HL Economics

Chapter 4: Elasticities

1) (a) With the use of examples, explain why some products have a low price elasticity while others have a high elasticity.

Generally, elasticity measures “how much one factor changes in response to a change in a different factor.” Furthermore, the price elasticity of demand (PED) measures “the responsiveness/sensitivity of consumers to a change in the price of a particular product”. We can determine this sensitivity of consumers to price changes or whether demand for a particular product has a low (inelastic) or high price elasticity (elastic), with the following factors:

  • Substitutes
      • More substitutes the product has, the higher price elasticity.
  • Proportion of income
      • Goods that make up a large proportion of a consumers income tends to have a high price elasticity
      • Because a certain percentage change in price will appear much larger to the consumer than the same percentage change in price of a good that makes up a very small proportion of income.
  • Luxury or necessity
      • Goods that are a necessity to consumers = low price elasticity
      • Luxury goods, products consumers can live without when price rises = high price elasticity
  • Addictive or not
      • Addictive goods tends to have = low price elasticity
      • E.g. tobacco, drugs, alcohol, and fatty/salty food
  • Time to respond
      • Goods that have increased in price in the short run = low price elasticity
      • Goods that have increased in price in the long run (more options)= high price elasticity

The lower the price of elasticity, the less influence the change in price of the product has on the quantity demanded and supplied. Most of these low price products are essential to  consumers and have less substitutes, thus the consumers are less sensitive to the change in the products price. Examples include: oil (gasoline), diamonds, tobacco, and staple foods (rice). On the other hand, products with a high price elasticity suggests that consumers are more sensitive to the change in price of the goods/service. So, goods with a high price elasticity are considered have many substitutes and are not essential, like: movie ticket, butter, and smartphones. This means, consumers will have a greater influence when there is a change in price and will most likely switch to buy its substitute good instead.

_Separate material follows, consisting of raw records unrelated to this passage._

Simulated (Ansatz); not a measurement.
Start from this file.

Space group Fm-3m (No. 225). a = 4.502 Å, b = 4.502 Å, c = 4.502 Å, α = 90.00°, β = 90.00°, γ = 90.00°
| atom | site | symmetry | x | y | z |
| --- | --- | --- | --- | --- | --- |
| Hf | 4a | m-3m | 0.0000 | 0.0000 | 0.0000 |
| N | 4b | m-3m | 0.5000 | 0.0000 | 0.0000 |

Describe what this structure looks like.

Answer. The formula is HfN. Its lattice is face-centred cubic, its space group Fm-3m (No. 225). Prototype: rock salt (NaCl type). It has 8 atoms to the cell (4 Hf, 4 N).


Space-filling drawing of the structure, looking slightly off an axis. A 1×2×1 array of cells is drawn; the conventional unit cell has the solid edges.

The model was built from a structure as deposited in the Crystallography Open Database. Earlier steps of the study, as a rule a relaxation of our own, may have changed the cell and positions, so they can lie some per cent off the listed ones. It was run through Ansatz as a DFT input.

(b) If you were employed as an economists by a business, discuss why a knowledge of the price elasticity of demand of your product would be useful.

A knowledge of the price elasticity of demand of my product would be useful since I can determine how much of the product to supply with the understanding of its high or low price elasticity. Say for example my product was butter; since this product has a high elasticity of demand, a change in price will have a great impact on the quantity demanded by the consumers. Thus, I will have to make sure the price of butter is constant or cheaper than any other substitute goods (like margarine) so the quantity demanded will not decrease. Although if my product was tobacco, I may increase the price of the good knowing that the product has a low price elasticity of demand. Since the change in price of low price elasticity goods have less influence on consumers, raising the price of tobacco may not change the quantity demanded of the good. Altogether, having an understanding of the price elasticity of demand will allow me to efficiently determine the product’s quantity supplied and its most suitable price.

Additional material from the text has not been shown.